Figure 5: Example operator for grasping from atop a surface. The operator has two arguments (both of type ‘obj’): a target object to pick up, and a surface from which to pick this object. The operator’s associated skill is parameterized by the discrete target object, as well as three continuous parameters that correspond to a cartesian position in the object’s coordinate frame at which the robot should attempt to grasp the object..

Recall that we represent an abstract state by the set of true ground atoms in that state. Thus, according to the transition model specified by the operators, given some current abstract state s, the next abstract state s’ after executing ground operator o can be obtained by: s’ = s ∪ (o.add_effects) \ (o.delete_effects), where ‘\’ denotes set difference.

Readers familiar with PDDL will recognize that our symbolic predicates and operators are largely similar to PDDL predicates and operators[4], where the main difference is the additional parametrized skill. This is no accident: having predicates and operators of this form allows us to leverage powerful domain-independent classical planners to perform search within the abstraction of our problems. In the next section, we will discuss the details of performing this search and shed light on how planning within the abstraction can be connected to planning in our low-level environment.
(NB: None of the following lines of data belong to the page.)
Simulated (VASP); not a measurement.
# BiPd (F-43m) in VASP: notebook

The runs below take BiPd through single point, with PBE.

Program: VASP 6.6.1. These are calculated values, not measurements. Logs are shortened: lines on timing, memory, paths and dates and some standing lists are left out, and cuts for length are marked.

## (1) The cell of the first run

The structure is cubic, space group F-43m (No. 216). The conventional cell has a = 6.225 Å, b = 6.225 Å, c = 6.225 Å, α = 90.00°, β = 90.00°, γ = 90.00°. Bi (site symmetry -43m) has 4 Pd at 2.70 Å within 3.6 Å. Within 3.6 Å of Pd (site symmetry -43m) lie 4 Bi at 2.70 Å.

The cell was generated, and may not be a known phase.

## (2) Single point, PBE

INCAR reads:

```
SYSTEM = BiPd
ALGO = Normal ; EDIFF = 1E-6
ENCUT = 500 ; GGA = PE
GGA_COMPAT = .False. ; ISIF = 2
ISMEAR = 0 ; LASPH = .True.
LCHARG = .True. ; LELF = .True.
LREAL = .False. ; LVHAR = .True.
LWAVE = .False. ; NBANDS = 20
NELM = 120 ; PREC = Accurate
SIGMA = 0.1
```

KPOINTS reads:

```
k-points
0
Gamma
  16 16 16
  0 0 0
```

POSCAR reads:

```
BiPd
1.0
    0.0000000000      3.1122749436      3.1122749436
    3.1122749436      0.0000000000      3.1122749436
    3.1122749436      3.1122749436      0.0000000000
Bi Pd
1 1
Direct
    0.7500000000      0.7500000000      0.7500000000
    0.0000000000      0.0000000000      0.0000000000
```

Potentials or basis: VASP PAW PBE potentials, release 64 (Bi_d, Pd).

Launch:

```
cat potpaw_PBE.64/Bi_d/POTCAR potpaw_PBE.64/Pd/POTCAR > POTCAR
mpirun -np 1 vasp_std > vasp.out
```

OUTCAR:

Bilevel Planning with Abstractions

First Attempt: Abstract Planning then Refinement

Given the abstractions in the form of predicates and operators that we have just described, it is now possible to perform abstract, high-level planning to achieve a particular goal.

Figure 6: Animated visualization of high-level planning with the provided abstractions. We first abstract our initial low-level state (x0) into an initial high-level state (s0), then use an off-the-shelf AI planning system to come up with a sequence of ground operators that achieve the goal conditions.

We start by converting our initial low-level state into a set of true ground atoms. We do this by running all possible predicate classifiers on the low-level state. We then feed this high-level state and goal into an off-the-shelf classical planning system (such as Fast Downward) to obtain a sequence of ground operators – i.e, an abstract plan – which defines a sequence of sub-goals that achieves the goal from this initial state. Since our abstraction is close to that of PDDL we can leverage powerful planning heuristics for further efficiency.

However, operators are purely an abstraction constructed in the agent’s mind: they cannot be executed in the environment! Fortunately, each ground operator is associated with a parameterized skill which can yield executable actions. However, we must specify a skill’s continuous parameters in order to execute it. Thus, we must introduce another component to our planning algorithm.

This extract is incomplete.